In hindsight there is little doubt that the first iPhone paved the way for a whole new smartphone experience, and it is often attributed to have started the “computer first, phone second” trend. But when you analyze what it actually brought to the table you see that it its main improvement, (software wise) compared to what was available then, was the vastly superior web browser. Beyond the browser it was actually one and often two steps backwards in several important areas for a device that was presumably a “computer first”.
Both Windows Mobile and Symbian were [beyond the browser] much more capable and resembled more a “mobile computer”; sure, the overall performance on WM was abysmal and its multitasking, though present, was virtually unavailable to the user unless you installed some third party app. But with both WM and Symbian you could do and had “basic” features that you would take for granted in a “mobile computer”:
-copy & paste
-a user accessible file system
-use you phone as a USB drive / drag & drop files between PC and phone
-user replaceable memory cards
-installing applications from any source, as opposed to a single “app store”

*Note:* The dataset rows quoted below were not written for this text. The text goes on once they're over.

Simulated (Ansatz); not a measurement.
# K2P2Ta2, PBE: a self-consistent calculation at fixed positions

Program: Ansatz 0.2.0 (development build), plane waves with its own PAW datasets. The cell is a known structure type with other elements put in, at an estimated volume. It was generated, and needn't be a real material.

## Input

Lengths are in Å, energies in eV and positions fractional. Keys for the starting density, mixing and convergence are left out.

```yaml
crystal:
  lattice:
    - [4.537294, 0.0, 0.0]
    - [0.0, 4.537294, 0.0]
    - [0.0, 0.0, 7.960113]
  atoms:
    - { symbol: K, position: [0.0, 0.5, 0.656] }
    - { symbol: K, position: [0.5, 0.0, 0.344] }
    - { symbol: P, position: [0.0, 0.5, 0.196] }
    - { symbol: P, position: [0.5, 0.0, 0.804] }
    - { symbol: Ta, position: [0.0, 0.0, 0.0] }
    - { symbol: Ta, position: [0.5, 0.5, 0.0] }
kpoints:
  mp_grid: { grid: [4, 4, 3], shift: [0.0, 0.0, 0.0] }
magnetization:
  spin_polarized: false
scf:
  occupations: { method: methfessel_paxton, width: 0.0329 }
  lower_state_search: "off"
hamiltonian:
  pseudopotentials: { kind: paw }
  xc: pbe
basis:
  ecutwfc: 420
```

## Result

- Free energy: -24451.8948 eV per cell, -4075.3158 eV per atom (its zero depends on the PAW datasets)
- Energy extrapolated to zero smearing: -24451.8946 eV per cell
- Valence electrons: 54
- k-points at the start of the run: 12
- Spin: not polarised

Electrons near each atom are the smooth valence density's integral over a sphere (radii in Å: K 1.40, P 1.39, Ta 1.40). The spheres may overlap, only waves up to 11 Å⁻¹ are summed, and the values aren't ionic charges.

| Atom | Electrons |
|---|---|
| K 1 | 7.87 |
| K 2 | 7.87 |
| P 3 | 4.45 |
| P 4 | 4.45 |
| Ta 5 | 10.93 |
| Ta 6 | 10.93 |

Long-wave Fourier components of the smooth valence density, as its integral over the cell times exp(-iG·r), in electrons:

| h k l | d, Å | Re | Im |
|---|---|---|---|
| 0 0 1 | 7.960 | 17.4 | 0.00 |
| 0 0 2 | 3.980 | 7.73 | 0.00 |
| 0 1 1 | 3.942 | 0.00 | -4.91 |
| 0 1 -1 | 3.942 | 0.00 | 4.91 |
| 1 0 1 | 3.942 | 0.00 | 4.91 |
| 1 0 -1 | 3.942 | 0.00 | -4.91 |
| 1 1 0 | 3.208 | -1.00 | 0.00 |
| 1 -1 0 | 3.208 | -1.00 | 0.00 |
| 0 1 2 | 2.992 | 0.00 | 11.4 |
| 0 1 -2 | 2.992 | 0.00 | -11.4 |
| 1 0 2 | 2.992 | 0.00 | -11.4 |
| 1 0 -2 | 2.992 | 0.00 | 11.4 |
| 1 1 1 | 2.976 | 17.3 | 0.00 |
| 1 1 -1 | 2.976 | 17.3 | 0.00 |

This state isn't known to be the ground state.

Given all the features the first versions of the iPhone was missing, can you blame Nokia for thinking that the iPhone/iOS was not a threat to them? I myself classified the iPhone as a smartphone (just barely) only starting from version 4 of iOS, when it gained the limited multitasking – prior to that it was simply a “smart dumbphone”; heck, the “phone second” bit seemed to refer more to the missing basic phone features of the first iPhone (no MMS and 3G) than to it actually resembling a computer.
However, you expect a lot more from a “mobile computer” than from a “smartphone”, and as such both iOS and Windows Phone fall way short – there is absolutely no way you can classify either one of them as “mobile computers” out of the box (i.e. without jailbreaking/hacking it). That is one of the reasons I am excited about the Nokia N9 as it is currently the device that, by the looks of it, most resembles a computer in your pocket.
But in the [not] long run I do want a true mobile computer that will give me the same freedom and capabilities as my desktop computer, which I why I am looking forward to see what Windows 8 is all about as it presumably will truly bring the PC to the phone; of course, if MeeGo or Canonical could come up with something before or around that same time, then that would be even more interesting.